Moving English Forward?
March 14, 2012 in Blog
I find this latest Ofsted report both interesting and worrying.
It comes at a time when there is a focus on the disproportionate number of black young people unemployed and the number getting 3 A Levels – 1 out of every 50 as compared to 1 in 8 whites.
Ofsted’s chief inspector, Sir Michael Wilshaw is concerned about literacy levels in primary schools and wants to introduce a ‘no excuses culture’. Among other things, he wants the Government to consider lifting the Level 4 benchmark at Key Stage 2 .
Interesting, because I remember well how badly the 50 experienced teachers I recruited from Trinidad to teach in Hackney’s primary schools (mainly) when I was director of education and leisure services there (1989-1996) were treated by headteachers and their UK trained colleagues, including black teachers. Those Trinidad teachers were rightly appalled at how poor children’s reading, writing and spelling skills were and set out to teach them those skills by tried and tested methods, especially the use of phonics. I had to discipline one headteacher who had walked into a class to observe a lesson and in the presence of 30 children had remonstrated with the Trinidad teacher and rubbed her work off the blackboard saying: we don’t use these teaching methods here.
I remember writing a report at the time in which I argued that if those Trinidad teachers who were succeeding so evidently in pushing up levels of achievement in Hackney’s primary schools had been from New Zealand or Australia, the Department of Education would have been parading them up and down the UK as exemplars of good practice and would have been packaging their teaching methods as recommended good practice in schools. Instead, many of those teachers had to suffer the stress of seeing their own children regress in the schooling system here and the indignity of having to teach an arbitrarily designed Literacy Hour which in their view was hardly likely to result in a more literate schooling population, as time indeed proved.
What is worse is that when they tried to demand more from their UK trained colleagues and from the black children they themselves were teaching, some black parents remonstrated with them for making their children work too hard. In one case, I had to intervene as director to prevent the escalation of an incident in which a black parent physically assaulted a Trinidad teacher for precisely that reason. In other words, whereas in the 1960s we started our supplementary schools in order to rescue our children from poor teaching and appallingly low standards in schools, using the methods we had learnt ‘back home’ and bringing to our work the high ambitions we had back home and the high expectations we had of the UK schooling system, by the 1980s/’90s a generation of UK schooled black parents had been socialised into the dumbing down of both schooling standards and educational aspirations.

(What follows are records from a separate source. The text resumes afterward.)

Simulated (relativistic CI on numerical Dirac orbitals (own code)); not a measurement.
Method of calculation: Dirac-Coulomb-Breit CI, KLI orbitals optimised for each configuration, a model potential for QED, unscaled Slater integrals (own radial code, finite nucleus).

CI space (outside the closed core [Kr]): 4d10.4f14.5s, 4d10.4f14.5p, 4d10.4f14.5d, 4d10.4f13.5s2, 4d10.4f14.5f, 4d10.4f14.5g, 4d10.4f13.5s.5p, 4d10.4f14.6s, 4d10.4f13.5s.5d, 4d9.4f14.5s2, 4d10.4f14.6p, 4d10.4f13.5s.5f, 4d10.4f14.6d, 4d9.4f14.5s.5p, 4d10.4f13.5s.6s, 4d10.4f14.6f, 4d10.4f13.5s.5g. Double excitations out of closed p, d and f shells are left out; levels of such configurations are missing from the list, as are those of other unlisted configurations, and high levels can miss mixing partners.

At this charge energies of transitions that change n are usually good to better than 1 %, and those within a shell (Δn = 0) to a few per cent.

Roll on 50 years since the birth of the supplementary/Saturday school movement and 22 years since the Trinidad teachers first experienced such racially clad ignorance at the hands of some Hackney headteachers, we now see government wanting to impose synthetic phonics on schools which are all supposed to be operating in this free space, free from the interference of local authorities and elected representatives of the people who could hold them accountable. Yet, in this age of devolved powers and of parental power, I see no evidence of black parents organising themselves to hold schools to account for the appalling attainment levels of black children or to hold themselves to account for dumbing down our own expectations of the schooling system. Presumably, we and the nation’s parents are happy to have that accountability rest solely with the chief inspector of Ofsted.
The report is worrying because it fails to address the issue of attitudes to reading, especially among boys, in the UK and elsewhere while they develop literacy in a completely new language, the language of the mobile phone and Facebook which for many of them have displaced real books. Children increasingly become proficient in this language (obscure to most adults) at a very early age. For many of them, the difficulty is in making the transition from that language which comes so naturally to them to the standard of speaking, spelling, reading and writing that accessing the curriculum demands.
The Department for Education is introducing ‘phonic screen checks’ at the end of Year 1. This is a further lowering of the age at which children are tested and at which teachers prepare children for tests. I wonder if those Trinidad teachers, some of whom are headteachers now, were to list and evaluate the number of government imposed changes they have implemented in the twenty two years since they started to teach in London schools, just what that list and those assessments would look like.
Maybe that is an exercise Sir Michael Wilshaw himself might care to do. He may be a new chief inspector with a new improvement agenda, but he might just consider how many times we have been here before.
Picture (home page): ’School Certificate Art‘, by Jonathan Ah Kit (Flickr)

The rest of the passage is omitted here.